BILL KELLER
by Bill Keller
My father took a homestead at Northern Valley in 1910. There was no school at Northern Valley at the time, so we went to London, Ont., for eight years to attend school. The fall of 1919 we came back to the homestead. Our closest village was Elk Point. To reach it we had to cross the river, by a ferry in summer, and on the ice in winter. The winter of 1919-20 I did chores for Mr. A.J. Monkman, who had the mail delivery from Elk Point to Vermilion, and back. The next winter Mr. Monkman asked me to drive the mail by horse team. The distance we covered was fifty-six miles, in winter in an open sleigh in all kinds of weather. I used to leave Elk Point at 7 a.m. and had to be in Vermilion by 6 p.m. There were several post offices between the two points. In those days the Mounted Police rode horses, patrolling from the north to Vermilion. I often met them on the trail.
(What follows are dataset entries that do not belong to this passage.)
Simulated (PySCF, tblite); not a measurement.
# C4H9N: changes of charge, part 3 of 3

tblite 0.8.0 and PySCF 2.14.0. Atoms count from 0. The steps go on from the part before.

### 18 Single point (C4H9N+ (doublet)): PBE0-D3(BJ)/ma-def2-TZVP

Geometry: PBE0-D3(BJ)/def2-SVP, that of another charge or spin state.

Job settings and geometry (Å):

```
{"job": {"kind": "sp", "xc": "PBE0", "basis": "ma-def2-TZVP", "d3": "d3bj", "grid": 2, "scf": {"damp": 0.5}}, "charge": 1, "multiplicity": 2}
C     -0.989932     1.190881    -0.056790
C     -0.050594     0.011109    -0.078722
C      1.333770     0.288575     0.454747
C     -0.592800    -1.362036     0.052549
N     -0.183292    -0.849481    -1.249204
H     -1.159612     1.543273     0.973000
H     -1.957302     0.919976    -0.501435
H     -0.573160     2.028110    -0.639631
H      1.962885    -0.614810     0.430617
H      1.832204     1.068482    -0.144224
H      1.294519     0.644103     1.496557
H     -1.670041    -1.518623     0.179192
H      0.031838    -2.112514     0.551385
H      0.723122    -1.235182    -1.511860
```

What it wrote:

Mr. Charles Hood was the Elk Point postmaster at that time. He had a hardware store on the corner where Steve Andrishak's Museum now stands. I stayed at the Caskey Hotel, which was east of the store. The Livery Barn was to south of the hotel. Livery barns were very important as most travel was by horses.
Later on, in the hungry thirties, I worked as second manon the ferry one summer.
Joe Keller, Charlie, Bill, Beth, Josephine, Joe and Nellie,
and the car that carried them to Alberta, 1919.
NOTE: Bill Keller died in January, 1977.